|Editing an EPS file.|
I have PS CS3, but that doesn't seem to work.
| 1:24 am on May 24, 2009 (gmt 0)|
I have an EPS file that I need to do some editing to. I can open it in photoshop, but that appears to be all I can do... meaning no layers, no editing, no nothing.
Is there something I'm missing, or can this file just not be edited in photoshop?
If this is indeed the case, is there any free/really cheap (Illustrator = not cheap) way for me to edit it?
I'm running Windows, by the way.
Thanks in advance for any help.
| 11:15 am on May 24, 2009 (gmt 0)|
EPS files are most commonly used to transport vector based images, like logos, into print documents. However, they can be used to save raster based images too, like photographs.
If the file is saved as a vector EPS, editing the file a vector application would be the best bet.
Inkscape is an option—I've not used it—but it's open source vector software, and with a plugin, can open and edit EPS files.
[edited by: limbo at 1:56 pm (utc) on May 25, 2009]
| 11:19 am on May 24, 2009 (gmt 0)|
To note. Photoshop will rasterise vector EPS's when it opens them.
I think it should have the option to maintain the vector properties, as it has the capability. He ho.
| 6:48 pm on May 24, 2009 (gmt 0)|
you could try photoline 32 ..it has trial version for 30 days ..
| 3:38 pm on May 25, 2009 (gmt 0)|
Thanks for the info/suggestions. I checked out linkscape and photoline, but ended up just downloading the trial of Illustrator, edited the file, and then uninstalled it.
Why in the crap doesn't photoshop have this ability? Just to get you to buy more adobe products?
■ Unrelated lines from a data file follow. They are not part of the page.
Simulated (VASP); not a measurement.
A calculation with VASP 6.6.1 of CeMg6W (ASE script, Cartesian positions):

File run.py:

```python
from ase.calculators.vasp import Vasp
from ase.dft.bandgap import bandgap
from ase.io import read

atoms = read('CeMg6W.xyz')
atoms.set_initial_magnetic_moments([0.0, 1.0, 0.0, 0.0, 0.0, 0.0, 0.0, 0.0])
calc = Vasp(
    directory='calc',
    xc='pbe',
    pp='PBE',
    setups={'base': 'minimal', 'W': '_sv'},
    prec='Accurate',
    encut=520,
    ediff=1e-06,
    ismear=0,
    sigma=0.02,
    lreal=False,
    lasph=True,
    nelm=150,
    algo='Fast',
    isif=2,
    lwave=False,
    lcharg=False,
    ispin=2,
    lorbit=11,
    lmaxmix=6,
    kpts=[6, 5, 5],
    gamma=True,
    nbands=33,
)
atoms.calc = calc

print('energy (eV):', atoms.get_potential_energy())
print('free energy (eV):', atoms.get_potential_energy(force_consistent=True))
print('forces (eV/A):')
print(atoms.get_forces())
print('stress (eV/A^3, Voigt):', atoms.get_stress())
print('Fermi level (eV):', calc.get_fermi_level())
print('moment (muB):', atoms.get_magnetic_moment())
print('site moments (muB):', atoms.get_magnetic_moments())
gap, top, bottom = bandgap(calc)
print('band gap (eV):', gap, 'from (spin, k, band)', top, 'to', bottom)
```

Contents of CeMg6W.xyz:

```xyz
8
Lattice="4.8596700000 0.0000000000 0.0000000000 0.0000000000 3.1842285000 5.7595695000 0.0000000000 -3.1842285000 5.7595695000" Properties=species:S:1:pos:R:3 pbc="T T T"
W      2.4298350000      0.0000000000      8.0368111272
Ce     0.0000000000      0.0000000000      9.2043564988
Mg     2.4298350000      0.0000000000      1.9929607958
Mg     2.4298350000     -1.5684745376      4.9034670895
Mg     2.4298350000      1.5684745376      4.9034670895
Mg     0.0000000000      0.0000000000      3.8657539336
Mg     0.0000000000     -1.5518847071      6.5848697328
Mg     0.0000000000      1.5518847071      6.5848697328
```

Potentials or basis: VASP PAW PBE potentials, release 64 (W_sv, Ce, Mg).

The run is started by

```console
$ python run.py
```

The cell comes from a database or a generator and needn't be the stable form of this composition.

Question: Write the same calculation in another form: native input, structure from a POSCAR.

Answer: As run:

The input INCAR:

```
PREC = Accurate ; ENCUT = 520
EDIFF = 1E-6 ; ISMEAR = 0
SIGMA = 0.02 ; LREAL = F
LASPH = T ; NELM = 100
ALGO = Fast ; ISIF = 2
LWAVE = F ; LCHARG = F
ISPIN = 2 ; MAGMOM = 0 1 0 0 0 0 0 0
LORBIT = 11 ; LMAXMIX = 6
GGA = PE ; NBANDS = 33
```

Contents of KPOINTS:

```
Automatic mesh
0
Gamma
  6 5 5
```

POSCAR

| 7:48 am on May 27, 2009 (gmt 0)|
I see your point, and it would be nice if Photoshop at least the option to recognise the layers in a vector EPS, but Illustrator is a vector editing programme, it's vastly different from Photoshop, and for the most part, needs to be.
Its range and wealth of vector tools would make PS a huge programme, if combines. It's a widely featured and useful as PS, but just used for a very different process of design.
I think it makes sense to keep the applications separate as both are such excellent tools I'd not want them to compromise any features.